Here is my 35-105mm f/3.5 mounted on my F-1 shooter. I have film in it and will be using this lens for a few weeks. Maybe longer.
Canon New FD 35-105mm f/3.5
an excellent walk-about lens
Unlike cameras, lens don’t seem to garner the same attention on the internet. This Canon New FD 35-105mm f/3.5 lens is a good case in point. I can find comments on it but nothing of substance other than people seem to like it.
Even the Canon Museum says very little about it beyond the basic information about construction. Here are some basic parameters:
Introduction: April 1981
Lens Type: Zoom
Focal Length: 35-105mm full frame
Max Aperature: f/3.5 at all focal lengths
Min Aperature: f/22
Aperture Blades: 5
Lens Mount: Canon FD
Construction: 15 elements in 13 groups
Filter Thread: 72mm filter ring
But what about the lens? What’s it like to handle and use. Well, the first thing I noticed when I acquired this lens was the solid heavy build. It is obviously of metal construction with a beautiful black finish. Focus and zoom are on two separate rings and function independently of each other (no push-pull zoom). Unfortunately the focus ring is on the front of the lens and the whole nore of the lens and the filter ring rotate with focus. This makes using a lens shade or polarizing filter very difficult.

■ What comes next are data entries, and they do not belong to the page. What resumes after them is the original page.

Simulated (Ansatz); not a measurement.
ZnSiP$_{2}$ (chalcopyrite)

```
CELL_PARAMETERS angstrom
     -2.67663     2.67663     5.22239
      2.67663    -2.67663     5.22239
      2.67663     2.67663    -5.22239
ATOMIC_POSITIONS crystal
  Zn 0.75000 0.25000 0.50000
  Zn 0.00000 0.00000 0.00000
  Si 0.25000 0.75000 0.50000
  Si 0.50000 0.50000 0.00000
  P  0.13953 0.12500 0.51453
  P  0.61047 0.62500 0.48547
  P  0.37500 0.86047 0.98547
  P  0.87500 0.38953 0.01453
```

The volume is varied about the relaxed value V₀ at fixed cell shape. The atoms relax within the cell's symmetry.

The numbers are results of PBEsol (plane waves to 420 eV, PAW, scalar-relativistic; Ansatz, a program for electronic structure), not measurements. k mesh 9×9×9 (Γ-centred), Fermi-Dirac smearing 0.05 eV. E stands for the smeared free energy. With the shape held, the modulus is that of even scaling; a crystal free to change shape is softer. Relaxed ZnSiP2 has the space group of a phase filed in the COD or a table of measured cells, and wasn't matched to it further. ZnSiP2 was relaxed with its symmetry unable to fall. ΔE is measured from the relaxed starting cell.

I noticed in reading about this lens a comment that it was subject to flare and I found that to be true. It does not like light sources ahead of it and it is prone to splashing light across the film. This makes the rotation of the lens hood ring a problem because this a lens that should be shaded.
I also saw comments that said this lens shows a noticeable vignette wide open but that this cleared up at f/8.0 and above. I found that to be true.
When I received my lens I immediately put it on my Canon R and took it out in the backyard. I don’t do really rigorous testing of my lenses like some web sites do. I just want to see how well a lens handles and whether it can take a decent picture.
Very quickly the vignette and flare were obvious but not objectionable. As described these problems disappeared at f/8.0.
This is a full frame image at a 35mm focal length. There is no apparent color fringing or light fall off in the corners.
From the same position, this is the full frame at 50mm f/8.0.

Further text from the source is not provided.